F-35 Insulation Fix: All Air Force Planes Flying By End Of Year
By Colin Clark Breaking Defense on October 14, 2016 at 2:49 PM
WASHINGTON: Israel and Japan are likely to get their first F-35 Joint Strike
Fighters on schedule, and the Air Force‘s operational F-35s should be flying
by the end of this year without faulty insulation in fuel pipes that could
damage the aircraft, the F-35 Joint Program Office says.
“Rapid progress is being made in fixing 15 operational F-35A aircraft
needing modifications to repair non-compliant Polyalphaolefin (PAO) coolant
tubes,” the JPO said in a statement. “Modifications started 7 October on the
first four aircraft and the work takes about three weeks to complete. All 15
aircraft are expected to fly again by the end of the year.”

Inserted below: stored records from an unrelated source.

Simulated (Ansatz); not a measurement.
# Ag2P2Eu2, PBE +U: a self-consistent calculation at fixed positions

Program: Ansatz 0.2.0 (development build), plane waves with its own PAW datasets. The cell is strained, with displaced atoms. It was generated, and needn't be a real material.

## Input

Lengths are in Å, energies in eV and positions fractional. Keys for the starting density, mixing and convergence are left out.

Flight operations for the 15 F-35A aircraft were suspended in September
following an inspection and discovery of debris in the fuel tank of an F-35A
aircraft. A supplier provided insulation that disintegrated when immersed in
fuel. Neither the JPO nor Lockheed martin have identified the supplier,
which continues to provide the program with insulation. It’s unlikely they’ll
make the same mistake twice.
The 42 aircraft still in assembly — including those for Israeli and Japan —
should start rolling off the line with fixed insulation in December.